This is a fair and important challenge, and I’m grateful for it.

You’re right to notice that I lean heavily on emergence and complexity, and that doing so risks softening the moral edge of what is often a more deliberate pattern. Part of that choice is strategic rather than evasive. I wanted to avoid collapsing the argument into accusations of malice or villainy, because the phenomenon I’m trying to surface persists even among people who believe they are acting responsibly.

That said, I agree with your deeper point: many systems remain impermeable not because they cannot respond, but because responsiveness carries real costs. It threatens efficiency, hierarchy, reputational safety, and, in some cases, economic advantage. Over time, unresponsiveness becomes an adaptive posture, not an accidental one.

Where I’m trying to be careful is in distinguishing between intent at the system level and at the individual level. People inside these systems often feel constrained rather than conspiratorial, yet the system as a whole reliably selects against permeability. That distinction matters to me because it explains why harm can be sustained without requiring bad actors — and why reform is so dangerous to those who attempt it.

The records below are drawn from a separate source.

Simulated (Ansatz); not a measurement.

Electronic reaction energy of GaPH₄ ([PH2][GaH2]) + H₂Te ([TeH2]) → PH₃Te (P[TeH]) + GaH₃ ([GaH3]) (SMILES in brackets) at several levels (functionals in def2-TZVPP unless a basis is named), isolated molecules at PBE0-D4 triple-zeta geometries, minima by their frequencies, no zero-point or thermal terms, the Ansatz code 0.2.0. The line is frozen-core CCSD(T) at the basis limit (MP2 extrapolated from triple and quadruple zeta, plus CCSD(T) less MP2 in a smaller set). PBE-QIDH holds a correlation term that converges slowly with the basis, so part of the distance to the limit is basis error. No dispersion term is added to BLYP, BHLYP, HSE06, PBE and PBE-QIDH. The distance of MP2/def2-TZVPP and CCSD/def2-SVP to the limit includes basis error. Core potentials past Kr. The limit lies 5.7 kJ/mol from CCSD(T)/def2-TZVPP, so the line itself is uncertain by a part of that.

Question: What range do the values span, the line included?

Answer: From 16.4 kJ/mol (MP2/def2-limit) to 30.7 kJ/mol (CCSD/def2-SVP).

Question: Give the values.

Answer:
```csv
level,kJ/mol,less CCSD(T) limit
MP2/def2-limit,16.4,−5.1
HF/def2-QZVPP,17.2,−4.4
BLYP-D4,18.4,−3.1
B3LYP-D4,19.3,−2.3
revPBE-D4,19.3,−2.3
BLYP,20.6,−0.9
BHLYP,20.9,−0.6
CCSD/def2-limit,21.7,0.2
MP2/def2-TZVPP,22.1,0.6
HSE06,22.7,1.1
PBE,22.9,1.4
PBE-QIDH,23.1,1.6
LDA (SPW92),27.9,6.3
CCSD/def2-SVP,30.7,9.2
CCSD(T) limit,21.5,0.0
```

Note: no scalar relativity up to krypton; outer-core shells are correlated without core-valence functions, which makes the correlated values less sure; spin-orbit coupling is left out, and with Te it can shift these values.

Your question about who gets to make a system permeable again without paying for it is the unresolved moral core of this work. In many cases, the answer is: no one without disproportionate risk. And that, to me, is precisely the signal that a system has crossed from being merely complex into being ethically inert.

I think you’re right that naming intent more explicitly may strengthen the piece, not weaken it. The challenge is doing so without letting the argument collapse into cynicism or fatalism — because the moment people believe all systems are hostage structures, they stop imagining repair at all. I will make an update to address your concern.